Reputation: 463
I am trying to parse the following input using awk patterns:
Smith, Jim 12.34
12.34 Jim Smith
I have a pattern checking to see if the first field contains an alpha character the second field contains an alpha character and the third contains a number and a second pattern checking for the second case like so:
$1 ~ /[A-Za-z]/ && $2 ~ /[A-Za-z]/ && $3 ~ /[0-9]/{
do fun things with record
}
$3 ~ /[A-Za-z]/ && $2 ~ /[A-Za-z]/ && $1 ~ /[0-9]/
{
this is the second form of the record
}
however, my program appears to be passing both checks and executing both actions. I have been trying to figure out where I am messing up but the same thing keeps happening. Any points in the right direction is much appreciated. I know there are tons of ways to do this. A few of which I have found, but I would like to know specifically what I am doing wrong here.
I'm running CentOS 7 with awk:
gawk --version
GNU Awk 4.0.2
Upvotes: 3
Views: 889
Reputation: 656
The problem is the newline before the opening braces after the second pattern. This will work as expected:
$1 ~ /[A-Za-z]/ && $2 ~ /[A-Za-z]/ && $3 ~ /[0-9]/{
print "do fun things with record"
}
$3 ~ /[A-Za-z]/ && $2 ~ /[A-Za-z]/ && $1 ~ /[0-9]/{ # NO newline here
print "this is the second form of the record"
}
Explanation: An AWK program consists of a sequence of pairs pattern { action }
, where either the pattern or the action can be omitted. Adding a newline between pattern and action will make awk parse that as a pattern with no action, followed by an action without pattern (i.e, an action that is executed unconditionally).
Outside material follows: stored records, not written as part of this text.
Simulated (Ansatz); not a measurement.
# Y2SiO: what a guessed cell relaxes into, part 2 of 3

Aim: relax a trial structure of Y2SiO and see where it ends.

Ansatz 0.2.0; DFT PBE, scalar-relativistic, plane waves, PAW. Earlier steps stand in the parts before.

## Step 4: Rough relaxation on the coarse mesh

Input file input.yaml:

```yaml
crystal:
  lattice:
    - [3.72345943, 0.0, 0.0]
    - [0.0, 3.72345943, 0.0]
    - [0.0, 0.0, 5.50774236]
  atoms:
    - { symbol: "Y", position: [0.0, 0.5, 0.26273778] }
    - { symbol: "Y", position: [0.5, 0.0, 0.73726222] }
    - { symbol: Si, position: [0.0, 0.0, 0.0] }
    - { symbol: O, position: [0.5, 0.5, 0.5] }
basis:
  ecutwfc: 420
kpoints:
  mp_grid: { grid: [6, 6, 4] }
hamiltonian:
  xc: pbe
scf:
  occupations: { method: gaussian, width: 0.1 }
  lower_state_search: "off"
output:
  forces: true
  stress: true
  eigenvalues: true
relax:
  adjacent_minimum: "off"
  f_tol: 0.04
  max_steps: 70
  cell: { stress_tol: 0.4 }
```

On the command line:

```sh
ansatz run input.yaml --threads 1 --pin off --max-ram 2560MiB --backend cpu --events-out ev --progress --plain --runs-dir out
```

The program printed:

Bottomline: stick to Egyptian Brackets in AWK.
Upvotes: 5
Reputation: 67497
If your fields include both alpha and numerical values it will pass both tests. For example.
$ echo "James007" | awk '/[a-zA-Z]/{print "alpha"} /[0-9]/{print "number"}'
will print both. If you want to restrict to only alpha and number you can do this
$ echo "James 007" | awk '$1~/^[a-zA-Z]+$/{print "alpha"} $2~/^[0-9]+$/{print "number"}'
Upvotes: 1